<b> Forum for teachers and administrators of IEP programs </b>
4 posts • Page 1 of 1
I believe intensive English programs are a good option for schools to offer, especially at a secondary level. This type of education is the closest you can get to immersion when unavailable at an early age. Engaging in an all English environment certainly facilitates students’ learning since it allows them to interact more in the target language, develop an auditory ease with the newly heard phonemes, notice stress patterns, etc. Intensive English programs allow students to progress much faster than regular groups, therefore allowing them to go deeper into their learning process in their later years since they have more time to devote to other educational subjects such as literature, culture, etc.
I think that having intense English programs is an excellent way to introduce English into someone’s life. It is a real learning situation where students are put in English people’ shoes: what I mean is that it is much more easier to learn a new language when the language is seen every minute of a day where as regular English programs sees a second language once or twice a week. I think that intensive English programs are the future of bilingual students: students will be talking a language at home and then another at school.

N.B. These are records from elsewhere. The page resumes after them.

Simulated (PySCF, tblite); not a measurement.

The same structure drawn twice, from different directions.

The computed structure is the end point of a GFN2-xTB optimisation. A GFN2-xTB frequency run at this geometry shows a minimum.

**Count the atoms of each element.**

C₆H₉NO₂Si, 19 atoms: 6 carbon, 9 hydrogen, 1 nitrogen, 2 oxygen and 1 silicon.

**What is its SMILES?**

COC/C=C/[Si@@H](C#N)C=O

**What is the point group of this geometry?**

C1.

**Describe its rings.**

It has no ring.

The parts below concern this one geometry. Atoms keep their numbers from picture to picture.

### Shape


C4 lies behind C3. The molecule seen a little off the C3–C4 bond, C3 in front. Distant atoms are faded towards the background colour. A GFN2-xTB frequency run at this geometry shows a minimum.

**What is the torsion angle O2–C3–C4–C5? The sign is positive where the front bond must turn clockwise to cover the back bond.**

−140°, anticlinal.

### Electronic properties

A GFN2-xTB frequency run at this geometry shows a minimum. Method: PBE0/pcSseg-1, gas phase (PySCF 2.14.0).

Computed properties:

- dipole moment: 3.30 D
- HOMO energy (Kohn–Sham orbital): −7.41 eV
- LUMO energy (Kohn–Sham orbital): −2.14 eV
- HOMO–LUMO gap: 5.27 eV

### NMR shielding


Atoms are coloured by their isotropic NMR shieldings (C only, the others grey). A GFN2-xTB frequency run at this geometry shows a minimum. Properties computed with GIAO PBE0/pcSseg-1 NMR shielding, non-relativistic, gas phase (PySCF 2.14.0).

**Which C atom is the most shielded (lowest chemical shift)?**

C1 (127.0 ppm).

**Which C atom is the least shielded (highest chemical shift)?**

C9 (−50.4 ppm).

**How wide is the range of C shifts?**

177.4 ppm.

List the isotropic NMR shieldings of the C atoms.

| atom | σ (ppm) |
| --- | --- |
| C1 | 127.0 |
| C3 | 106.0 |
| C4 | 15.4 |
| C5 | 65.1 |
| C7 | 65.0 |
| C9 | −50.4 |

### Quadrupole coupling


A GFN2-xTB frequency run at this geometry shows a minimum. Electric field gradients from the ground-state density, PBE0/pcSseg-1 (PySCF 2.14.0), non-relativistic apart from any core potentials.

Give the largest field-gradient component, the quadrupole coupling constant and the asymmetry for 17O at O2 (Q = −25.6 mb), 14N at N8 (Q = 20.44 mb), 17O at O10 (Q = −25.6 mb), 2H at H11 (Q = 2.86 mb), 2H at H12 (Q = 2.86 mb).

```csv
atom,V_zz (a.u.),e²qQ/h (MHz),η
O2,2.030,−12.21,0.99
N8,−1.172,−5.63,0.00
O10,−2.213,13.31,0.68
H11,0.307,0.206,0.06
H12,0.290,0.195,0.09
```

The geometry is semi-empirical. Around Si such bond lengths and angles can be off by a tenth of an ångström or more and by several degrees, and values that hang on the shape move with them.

I agree that IEP programs could be a very effective way for students to learn a new language. From what I have read, it seems that most IEP programs are offered through 2-4 year colleges and universities. Has anyone seen this type of program offered in public secondary schools? The full-time approach that this program offers can be very intense and requires students to really commit a lot of time to learning the language. I wonder if this is the best approach for teenage students, who are often new to prioritizing commitments and responsibilities. Although, such an intensive program could teach ELLs a significant amount of language in a shorten amount of time. I like the approach of Sheltered English for secondary school students. This way, students get to work with a teacher who is trained to teach both ESL and specific subject matters. If English instruction is content centered, they will be at less of a disadvantage when they are submerged into regular English speaking classes.
Is IEP effective and widely used for Elementary School Aged Students? Is the native language used at all for teaching English grammar. I am teaching English in Taiwan at a English Cram school and it appears you still need to use Chinese to explain English Grammar also for the definition or translation of words. Is IEP effective primarily for High School and College students with basic English education from elementary and junior high schools?